(The Root) — Last week President Obama made history yet again.
"This is the first time a president's ever early voted; it's pretty exciting," Obama told NBC News in Chicago recently as he cast his ballot in person before Election Day.
To attract more citizens to the polls, both he and Republican opponent Mitt Romney have been encouraging Americans to cast their ballots early for some time. And while 15 states, including New York and battleground Pennsylvania, don't allow this practice, in places like Texas and Maryland, people began the 2012 presidential election weeks ago.
According to Colorlines voting expert Brentin Mock, whether a state offers early voting often depends on the government's party lines.
"Democrat governments and secretaries of state tend to institute early voting, and Republicans don't," Mock told The Root. "Once early voting has been made law, it's hard to take away without it looking partisan, so Republican governors and secretaries of state in states with early voting will try to restrict hours instead, as is the case in Ohio and Florida."
Early voting is an option in 32 states as well as Washington, D.C. This description includes absentee ballots, mailed in with or without excuse. If a state requires an excuse, this means a person must explain why he or she would not be able to reach the polls on Election Day. New Jersey is the only state that allows no-excuse absentee ballots but no early voting.
To learn if your state has early voting, which may end on Friday, Nov. 2, or continue in some places on Saturday, Nov. 3, check your state's Board of Elections website. Websites like the Long Distance Voter have a wealth of information, listed by state, regarding how and where to cast your ballot ahead of Election Day. Voters can also search "where to vote" on Google, and a prompt should appear delineating not only where you should vote by location but also the names that will appear on your local ballot, separated by political parties and offices.
However, in states along the Eastern Seaboard, Hurricane Sandy's aftermath might affect early voting results.
"The storm's impact on early voting is certainly going to affect voters of color disproportionately more relative to other populations," Jon Rogowski, a political scientist at Washington University at St. Louis, told Colorlines.

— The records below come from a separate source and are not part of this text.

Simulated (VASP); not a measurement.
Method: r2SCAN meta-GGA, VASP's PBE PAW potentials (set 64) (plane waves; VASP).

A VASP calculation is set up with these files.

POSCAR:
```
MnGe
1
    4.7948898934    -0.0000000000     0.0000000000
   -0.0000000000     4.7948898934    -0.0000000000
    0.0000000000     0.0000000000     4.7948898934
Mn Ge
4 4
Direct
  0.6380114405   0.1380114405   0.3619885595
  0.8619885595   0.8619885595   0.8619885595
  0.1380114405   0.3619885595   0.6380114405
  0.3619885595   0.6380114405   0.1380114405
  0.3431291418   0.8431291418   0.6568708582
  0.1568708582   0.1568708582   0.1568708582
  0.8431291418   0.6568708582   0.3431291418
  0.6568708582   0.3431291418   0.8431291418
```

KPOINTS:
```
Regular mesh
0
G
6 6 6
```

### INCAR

Ultimately, more than 46 million people are expected to vote early this year, according to NBC News. These numbers are much higher than those posted during the 2008 presidential election, and much of that is the result of get-out-the-vote campaigns working to circumvent voter disenfranchisement, suppression and confusion brought on by vacillating voter-ID laws, some of which have been overturned in states such as Pennsylvania.